There are no end of boutique children’s patterns in the quilt shops these days, but few of them really turn my head. I sew mainly with Oliver + S patterns because they’re the gold standard or with Simplicity because they’re easy and predictable. For basics, I turn to the big four when they’re on sale at Joann and for something special I know Oliver + S will be worth every penny. I like tried and true proessional patterns so I don't run into too many problems. But once in a while, it’s nice to try something different. Enter Clever Charlotte.
The unique style of Clever Charlotte caught my eye a few months back. Sophisticated and urban, yet utterly appropriate for children, these are the kinds of styles I see on the city playgrounds and in the high end boutiques downtown. And since I have Society Hill tastes on a South Philly budget, I was definitely interested in recreating those looks myself. The whole concept appealed to me, from the imaginative mascot and whimsical bird names to the ready to wear styling. I also like the instant gratification factor of their totally complete kits. I don’t know about you, but I sometimes get fed up with the amount of time I waste tracking down supplies when I could actually be sewing. The whole operation looked well done, so when Erin offered me a pattern to try out, I jumped at the chance, even though my baby won’t grow into their patterns until next year. I’m pleased to say I was not disappointed.
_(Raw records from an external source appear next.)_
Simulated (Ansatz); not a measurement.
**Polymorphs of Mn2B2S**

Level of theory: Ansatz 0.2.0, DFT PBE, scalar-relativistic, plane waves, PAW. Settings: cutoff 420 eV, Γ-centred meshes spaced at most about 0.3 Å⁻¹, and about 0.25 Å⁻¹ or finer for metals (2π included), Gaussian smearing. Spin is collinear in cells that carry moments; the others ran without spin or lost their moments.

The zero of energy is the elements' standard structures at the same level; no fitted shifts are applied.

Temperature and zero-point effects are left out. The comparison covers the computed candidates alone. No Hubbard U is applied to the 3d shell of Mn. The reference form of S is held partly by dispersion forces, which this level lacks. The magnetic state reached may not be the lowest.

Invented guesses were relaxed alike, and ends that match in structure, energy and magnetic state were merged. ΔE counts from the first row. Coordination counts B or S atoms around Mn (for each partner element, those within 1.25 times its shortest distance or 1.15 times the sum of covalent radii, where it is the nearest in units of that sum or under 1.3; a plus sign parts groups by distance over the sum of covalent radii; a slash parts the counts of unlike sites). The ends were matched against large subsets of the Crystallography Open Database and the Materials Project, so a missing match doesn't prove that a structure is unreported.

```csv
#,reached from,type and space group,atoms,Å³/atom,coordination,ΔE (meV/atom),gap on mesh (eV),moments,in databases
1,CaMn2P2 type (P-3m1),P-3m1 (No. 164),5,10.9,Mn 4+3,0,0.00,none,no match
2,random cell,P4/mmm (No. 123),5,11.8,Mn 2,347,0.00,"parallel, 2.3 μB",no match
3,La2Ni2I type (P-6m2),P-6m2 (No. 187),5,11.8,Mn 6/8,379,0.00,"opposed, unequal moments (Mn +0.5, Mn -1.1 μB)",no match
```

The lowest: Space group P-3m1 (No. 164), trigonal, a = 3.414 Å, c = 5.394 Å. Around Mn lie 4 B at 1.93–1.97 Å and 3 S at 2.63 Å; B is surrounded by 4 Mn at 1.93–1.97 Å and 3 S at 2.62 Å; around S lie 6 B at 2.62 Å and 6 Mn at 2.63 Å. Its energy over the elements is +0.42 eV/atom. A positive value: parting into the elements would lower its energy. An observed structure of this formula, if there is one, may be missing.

This is the new Eider Tunic in size 2T, modeled by a friend who loves dress up. I haven’t worked with two year olds in a while, so I borrowed a trick from Gail and hid a few treats in the pockets for little Kass to find. She does look a little like a sweet duck with a puffed out white breast, doesn’t she? (OK, I admit. I’m not a bird girl and I had no idea what an Eider was until I looked it up on Wikipedia.)
A few presentation details for those of us who are picky: The pattern is packaged in a re-sealable pouch, which is nice for storing your traced pieces, notes, fabric scraps or whatever. It is the same size as traditional patterns, so you can store it easily. The pattern is printed on heavier weight tissue that will hold up to repeated tracing and re-folding. The instructions are geared toward new sewers and explain steps in detail. What I liked most was the extra tip to use a piece of cardboard as a pressing aide for the yoke. I love learning new tricks and hope other patterns offer similar skill building opportunities. I would appreciate a line drawing on the package so I can more easily see the design, but maybe that doesn’t matter too much.
The pattern pieces fit together perfectly without any problem. The yoke is a bit tricky to get perfect, but curved pieces always are. I found the instructions for the sleeve hem a little unusual, so I attached the bias hem a more typical way, with the seam stitched together and the raw edges tucked under. I sewed the yoke last to avoid changing my thread back and forth. Also, I basted the yoke opening to make the seam easier to press, then picked out the basting.
The yoke finishes itself nicely and I finished the rest with – you guessed it – French seams. (Maybe I should have named my blog “I heart French Seams.”) At the underarm, I press seams in opposite directions to reduce the bulk where they come together. I clip the French seam allowances very close to the stitching before the second pass and I’ve never been troubled by bulk. I wouldn’t have done those raglan French seams on anything heavier, but the lawn I used here was lightweight and very prone to fraying. You may recognize the fabric. It’s the same as for Kitty’s French dress, in black. I bought whatever I could find of this lawn. The yoke is a soft linen cotton blend from my stash and the tie is satin faced ribbon.
The only alterations I made were pockets. I felt even a tiny girl needed pockets but didn’t want to interfere with the design lines, so I tucked them in the seams. What I’d do differently next time is to self face the yoke or at least use a featherweight fusible. I used what I had on hand and it’s just a little too stiff around a small person’s neck for my liking. On the other hand, I stitched the pintucks into the interfaced piece, which gave them lovely definition. You could pintuck beforehand for a subtler effect.
I styled mind closely to the pattern package this time, but I can see lots of other possibilities. It would be so snuggly in a pinwale cord. You could try corded pintucks or eliminate them and use a print for the yoke. A Christmas red with a white yoke would be wonderfully festive, but in a grown up modern way. You could do various things with the waist tie or leave it off and shorten this to a blouse. How about trading the sleeve pintucks for gathers and finishing them with a bracelet cuff?